Work

Production systems, open-source contributions, and project notes. The work entries keep the measurable details, but avoid internal implementation specifics.

Systems

Zero-Downtime Migration Across 60 OpenSearch Clusters

Amazon, 2025

Led a staged migration of 1PB+ search data while maintaining availability and improving latency.

Scope
56B seller listings, 8.7M partners, multi-region traffic; sustained approximately 5K read TPS and approximately 200K write TPS during a 2-day migration window.
Result
Completed migration with zero client downtime. Reduced p90 API latency by 15% through Graviton-based OpenSearch capacity optimization.
Work
Phased cutover with guardrails and rollback criteria. Capacity planning tied to read/write traffic envelopes. Real-time validation and operational runbooks.

Traffic Prioritization Reduced Seller-Visible Ingestion Delay by 80%

Amazon, 2025

Designed a schema-driven prioritization layer so seller-facing updates remained fast during heavy backfills.

Scope
Ingestion pipelines supporting seller contribution updates and backfill workloads.
Result
Reduced p99 seller-facing delay from 90 minutes to 18 minutes. Improved listing visibility timeliness during periods of high system load.
Work
Schema-based sidelining and prioritization controls. Explicit SLO-oriented queue and throughput policies. Operational metrics and alerting tied to customer-visible latency.

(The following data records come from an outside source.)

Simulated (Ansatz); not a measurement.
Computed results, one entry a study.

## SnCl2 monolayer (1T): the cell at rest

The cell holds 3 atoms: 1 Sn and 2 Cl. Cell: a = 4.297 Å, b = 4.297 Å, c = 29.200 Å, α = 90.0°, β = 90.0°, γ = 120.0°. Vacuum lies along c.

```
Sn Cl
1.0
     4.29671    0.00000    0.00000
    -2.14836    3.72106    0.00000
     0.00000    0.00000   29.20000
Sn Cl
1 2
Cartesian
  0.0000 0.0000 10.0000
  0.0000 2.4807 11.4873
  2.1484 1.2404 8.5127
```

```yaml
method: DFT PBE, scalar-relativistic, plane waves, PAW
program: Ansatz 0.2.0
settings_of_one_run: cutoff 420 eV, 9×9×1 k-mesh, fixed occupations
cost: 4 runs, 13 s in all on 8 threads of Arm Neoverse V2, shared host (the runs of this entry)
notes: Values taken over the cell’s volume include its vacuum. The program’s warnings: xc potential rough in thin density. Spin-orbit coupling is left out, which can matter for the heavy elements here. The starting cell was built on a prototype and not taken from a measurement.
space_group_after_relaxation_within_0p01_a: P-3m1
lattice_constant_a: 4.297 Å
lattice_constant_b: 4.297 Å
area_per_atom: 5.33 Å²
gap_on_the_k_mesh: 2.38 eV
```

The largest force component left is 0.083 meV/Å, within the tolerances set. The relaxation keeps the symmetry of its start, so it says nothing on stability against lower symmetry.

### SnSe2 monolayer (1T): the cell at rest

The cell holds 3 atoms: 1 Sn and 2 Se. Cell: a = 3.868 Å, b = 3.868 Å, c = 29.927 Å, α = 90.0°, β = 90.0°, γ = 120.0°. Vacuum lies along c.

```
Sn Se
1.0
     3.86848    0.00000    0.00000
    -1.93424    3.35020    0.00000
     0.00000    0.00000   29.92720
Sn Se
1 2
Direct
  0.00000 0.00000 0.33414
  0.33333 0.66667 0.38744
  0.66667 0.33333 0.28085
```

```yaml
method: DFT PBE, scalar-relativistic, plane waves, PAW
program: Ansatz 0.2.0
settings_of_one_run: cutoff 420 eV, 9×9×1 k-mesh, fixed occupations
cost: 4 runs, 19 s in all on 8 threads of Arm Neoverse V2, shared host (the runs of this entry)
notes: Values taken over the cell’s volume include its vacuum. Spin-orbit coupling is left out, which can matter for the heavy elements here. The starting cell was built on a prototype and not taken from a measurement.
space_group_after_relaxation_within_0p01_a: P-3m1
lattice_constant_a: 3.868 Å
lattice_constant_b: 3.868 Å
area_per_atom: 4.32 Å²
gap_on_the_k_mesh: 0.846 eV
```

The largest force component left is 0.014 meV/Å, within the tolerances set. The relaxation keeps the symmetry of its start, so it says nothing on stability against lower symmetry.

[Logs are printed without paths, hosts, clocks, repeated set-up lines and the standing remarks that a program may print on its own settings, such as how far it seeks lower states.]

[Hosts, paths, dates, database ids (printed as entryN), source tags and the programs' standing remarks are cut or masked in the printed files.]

Amazon Haul: Seller Management and Buyability Visibility

Amazon, 2024

Delivered platform capabilities that let sellers manage Haul listings and see accurate buyability status from offer creation.

Scope
Seller onboarding and listing lifecycle flows for a new marketplace program.
Result
Enabled launch-critical seller workflows for Haul. Introduced an extensible data model for future marketplace programs.
Work
Modeled program-aware data contracts and lifecycle states. Built extensibility points to avoid one-off launch logic. Integrated with seller-facing management surfaces.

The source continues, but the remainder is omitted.